Chaplain’s Corner – Outdo One Another

“His divine power has given us everything we need for a godly life through our knowledge of him who called us by his own glory and goodness.Through these he has given us his very great and precious promises, so that through them you may participate in the divine nature, having escaped the corruption in the world caused by evil desires. For this very reason, make every effort to add to your faith goodness; and to goodness, knowledge; and to knowledge, self-control; and to self-control, perseverance; and to perseverance, godliness; and to godliness, mutual affection; and to mutual affection, love” (2 Peter 1:3-7).

We started this series on Godliness several weeks ago, looking at Peter’s instructions about growing in our godly life. We are closing in on the ultimate pursuit, which is love. That will be our topic for next week. This week is the penultimate (word for the day: look it up) objective, and that is mutual affection. We are to strive for mutual affection.
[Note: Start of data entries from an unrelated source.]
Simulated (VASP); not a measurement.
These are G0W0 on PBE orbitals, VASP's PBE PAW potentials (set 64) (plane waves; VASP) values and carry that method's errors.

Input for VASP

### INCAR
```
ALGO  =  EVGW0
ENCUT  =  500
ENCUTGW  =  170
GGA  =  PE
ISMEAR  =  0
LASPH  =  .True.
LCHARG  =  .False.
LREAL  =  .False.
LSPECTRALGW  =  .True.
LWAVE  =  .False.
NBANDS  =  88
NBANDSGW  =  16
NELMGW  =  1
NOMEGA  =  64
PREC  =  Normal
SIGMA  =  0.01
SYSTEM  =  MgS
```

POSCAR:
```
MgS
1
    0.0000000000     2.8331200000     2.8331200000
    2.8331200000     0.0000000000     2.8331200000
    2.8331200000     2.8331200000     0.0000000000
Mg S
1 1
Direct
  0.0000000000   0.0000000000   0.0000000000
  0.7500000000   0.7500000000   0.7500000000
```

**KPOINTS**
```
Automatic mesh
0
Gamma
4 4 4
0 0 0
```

Thinking literally about this results in a conundrum. Since mutual means something that is experienced by two people, how can we strive for something that is the responsibility of the other person? Stay with me and we will figure it out.

Starting with affection, we understand affection to be a feeling of liking or caring for someone, a tender attachment, fondness. When we feel this way about someone, we want to show it. We demonstrate affection by our actions. The opposite of affection is being detached, uncaring, unloving, and perhaps even rejection, hatred, loathing. When we feel affection toward someone, we naturally want them to be happy, pleased, healthy, to have all the good things, and we will do what we can to provide these things for them. That further means that we will act with the intention for them to be pleased or at least for it to be for their good and not their harm. We are not being affectionate to serve our own purposes. Truly demonstrating affection is other-focused; it recalls all the “one-another’s” that the Bible teaches (here are just a few):

  • Be kind to one another (Ephesians 4:32a)
  • Forgive one another (Ephesians 4:32b, Colossians 3:13b)
  • Bear with one another (Ephesians 4:2-3, Colossians 3:13a)
  • Encourage one another (Hebrews 10:24)
  • Do Good to one another (1 Thessalonians 5:15)
  • Serve one another (Galatians 5:13, 1 Peter 4:10)

So how do all these commands jibe with the adjective “mutual?” A key would be communication. We must be open and transparent with each other, asking what is pleasing to the other, and sensitive to both verbal and nonverbal feedback. We always assume the best intentions from the other. And since we can only be responsible for our own actions, we set the example. We do not give up, even when our affection is not reciprocated, because over time, the odds are that it will be.

Lastly: in order for our desire and effort toward mutual affection to be genuine, the foundation of the preceding attributes in our key passage must be in place. Faith, goodness, knowledge, self-control, perseverance, and godliness must be increasing in our own lives to be the kind of person who is genuinely affectionate—with all that implies—toward another in a way that models and inspires those same attributes in the other.

“Love one another with brotherly affection. Outdo one another in showing honor” (Romans 12:10).